If you were to ask one of my friends to describe how I spend the majority of my evenings, the description you’d get would probably be that of a befuddled fop sipping tea in the tub, re-reading Evelyn Waugh’s Brideshead Revisited, muttering phrases like the following in a faux British accent: “Oh, dear me, Sebastian has fled to Morocco! I dearly hope he doesn’t ruin himself with drink!”
In other words, I’m not usually considered a very intense person. As I finish the fourth week of my exercise campaign with Evolution Fitness, I find myself thinking more and more about something my trainer Sam said: “All of these exercises are good, but if you don’t have intensity when you come work out, your results won’t be that great.”

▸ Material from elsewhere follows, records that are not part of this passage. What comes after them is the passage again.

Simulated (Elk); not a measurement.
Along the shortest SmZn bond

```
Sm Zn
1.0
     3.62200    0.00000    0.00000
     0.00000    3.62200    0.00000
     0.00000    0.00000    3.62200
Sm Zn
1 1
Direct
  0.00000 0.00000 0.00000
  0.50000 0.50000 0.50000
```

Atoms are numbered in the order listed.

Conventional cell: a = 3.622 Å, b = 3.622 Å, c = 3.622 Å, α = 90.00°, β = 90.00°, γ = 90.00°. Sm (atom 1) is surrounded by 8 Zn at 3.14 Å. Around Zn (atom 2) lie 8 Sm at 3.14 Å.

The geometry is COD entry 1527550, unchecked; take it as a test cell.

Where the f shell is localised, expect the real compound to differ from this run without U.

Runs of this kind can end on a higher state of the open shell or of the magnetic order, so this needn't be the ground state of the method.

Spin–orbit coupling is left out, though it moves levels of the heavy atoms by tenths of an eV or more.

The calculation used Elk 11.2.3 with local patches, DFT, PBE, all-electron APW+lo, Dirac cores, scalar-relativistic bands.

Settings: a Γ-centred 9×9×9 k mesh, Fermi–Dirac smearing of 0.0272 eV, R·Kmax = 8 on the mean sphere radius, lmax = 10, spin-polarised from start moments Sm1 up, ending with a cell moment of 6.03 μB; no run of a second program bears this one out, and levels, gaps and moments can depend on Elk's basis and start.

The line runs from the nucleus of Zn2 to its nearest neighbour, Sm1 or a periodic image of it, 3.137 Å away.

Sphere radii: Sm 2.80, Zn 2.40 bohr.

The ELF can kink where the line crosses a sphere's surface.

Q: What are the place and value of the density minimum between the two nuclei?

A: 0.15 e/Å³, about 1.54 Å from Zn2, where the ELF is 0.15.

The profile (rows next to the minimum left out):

My friends are right to a degree — I do enjoy a good bath, and I’ve read all the better works of Evelyn Waugh — but I can be intense. It’s intensity that got me through school and allows me to churn out so many articles and helped me quit drinking three years ago. When I set my mind on something, I become very intense. At those times, it hardly matters that Sebastian has fled to Morocco — I need to get to the gym, goddammit! It’s paying off, too, because I’ve lost 10 pounds. That’s a little more than two pounds each week.
Evolution Fitness is a small gym, but unlike some larger gyms where folks mill around cluelessly, people seem to go to Evolution when they’re serious about getting into shape. Everyone’s on some kind of intense, tailored, trainer-monitored program.
Sam seems satisfied with my progress, but it irks him that I rarely call exercises by their proper names. To me, every exercise is a “thingy.” It’s silly of me, given that most of the exercises have names that pretty much write themselves. For example, a squat-curl-press is simply that: you squat, then curl, then press. I’m considering inventing an exercise called the “T-rex” just to piss Sam off.